But the Englishman William Adams, captain of a Dutch ship, denounced the Catholic missionaries to the new emperor, accusing them of spying on behalf of the Spanish for the invasion of Japan. An edict of 1614 expanded the persecution. The religious were massacred, the churches destroyed, and Christianity was forbidden under pain of death. But nothing could shake the brethren of the Rosary confraternities. They went to torture as to a feast, most of them donning the white robe and black cloak of the confraternity, and wearing their rosary around their neck or carrying it in their hand. When Japan shut itself off from the outside world in 1638, Rome was convinced that there were no more Catholics left in the country.

 

Catholics Without Priests. It was in 1858 that Japan opened its ports once again to foreigners. A new Catholic mission was inaugurated at Nagasaki on January 10, 1865. But what was the surprise of Fr. Petitjean, M.E.P.,14 on March 17, 1865, when he saw a group of some 15 Japanese enter his newly built church and announce that they were Catholics. They learned that there were thousands of them throughout the country. Deprived of priests by the persecution, they had continued to meet under the leadership of the major-domos of the Rosary confraternities. They had transmitted the Faith by means of the Rosary and the two sacraments that laymen can administer: baptism and marriage.15 They showed the priests rosary beads that had been kept for 200 years, as well as the works on the mysteries of the Rosary in ancient Japanese. Two years before, the Protestants had built a temple at Nagasaki, but finding there neither crucifix nor saint’s image to venerate, the Japanese Catholics understood that it was not the true religion. They recognized the Catholic missionaries by three signs: devotion to our Lady, obedience to the Pope, and celibacy. “They are virgins, thank God, thank God,” they cried out as they bowed low before Fr. Petitjean, who told them that Catholic priests are not married.

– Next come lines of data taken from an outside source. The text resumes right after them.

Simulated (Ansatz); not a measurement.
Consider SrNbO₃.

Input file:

In memory of this discovery of Catholics, a liturgical feast is celebrated annually in Japan on March 17, the feast of Beata Maria Virgo de inventione christianorum.16 The Mass celebrated is the one of the common of the feasts of the Blessed Virgin.17

The Wars of the Vendée

It is undeniable that the Rosary upheld the Vendean resistance of 1793-95, which led the Vendeans to the glory of martyrdom and which saved Catholicism in France, and this was thanks to the preaching of St. Louis de Montfort and his Montfortians. Some deny this.18 Professor Jean de Viguerie rebuts this assertion with his usual exactitude:

The real cause of the uprising was religious. The songs, prayers, the insignia, the name of the army—Catholic and Royal—conferred on it from its inception a religious character….Throughout the whole of the 18th century, this region benefited from an intense evangelization thanks to the parish missions conducted by the Montfortian Fathers, disciples of St. Louis Grignion de Montfort. A map of the Montfortian missions would show that during that century a great number of the insurgent parishes had received at least one visit of the missionaries. They instilled three devotions in the people’s hearts: the Cross, the Blessed Sacrament, and the Rosary….Without this missionary apostolate, and without the spirit of sacrifice that it fostered, the Vendée cannot be understood.19

In his description of the Vendée between 1793 and 1795, written in 1818, Jean Alexander Cavoleau wrote: “On the march and in the encampments, they devoted themselves to all the practices of devotion. I came across a large group as they knelt and very devoutly recited the Rosary; then I saw them march off singing hymns.”20 In her Memoirs, the Marchioness de la Rochejaquelein remarks that after the fall of Bressuire (May 2, 1793):

In the evening, we were surprised and edified to see in every room soldiers kneeling, reciting the Rosary led by one of them, and we learned that they never failed to do so three times a day.21

Thus, they would recite the entire Rosary daily.

Victories over Communism

The October Revolution of 1917 in Russia was not a simple coup d’état perpetrated to effect a regime change; above all it aimed at “spreading throughout the world the institutions and morals of atheism.”22 It occurred, moreover, during the great conflict of 1914-18, which was the first of the wars aiming at the establishment of a world government. It was the supreme assault against the social reign of Christ.23

“The devil has engaged in a decisive battle, the final battle, where one of the two will emerge victor,” the Virgin Mary told Sr. Lucy of Fatima.24 “In this battle, the Virgin Mary, who calls herself Our Lady of the Rosary,25 comes to say that the ultimate remedies given to the world are the holy Rosary and devotion to the Immaculate Heart of Mary. ‘Ultimate’ means that there will be no more given.”26

Our Lady’s triumph which she promised in her apparition of October 13, 1917, at Fatima, will result from the widespread practice of the Communion of reparation of the five first Saturdays, and by the consecration of Russia to the Immaculate Heart of Mary by the Pope and the bishops united to him.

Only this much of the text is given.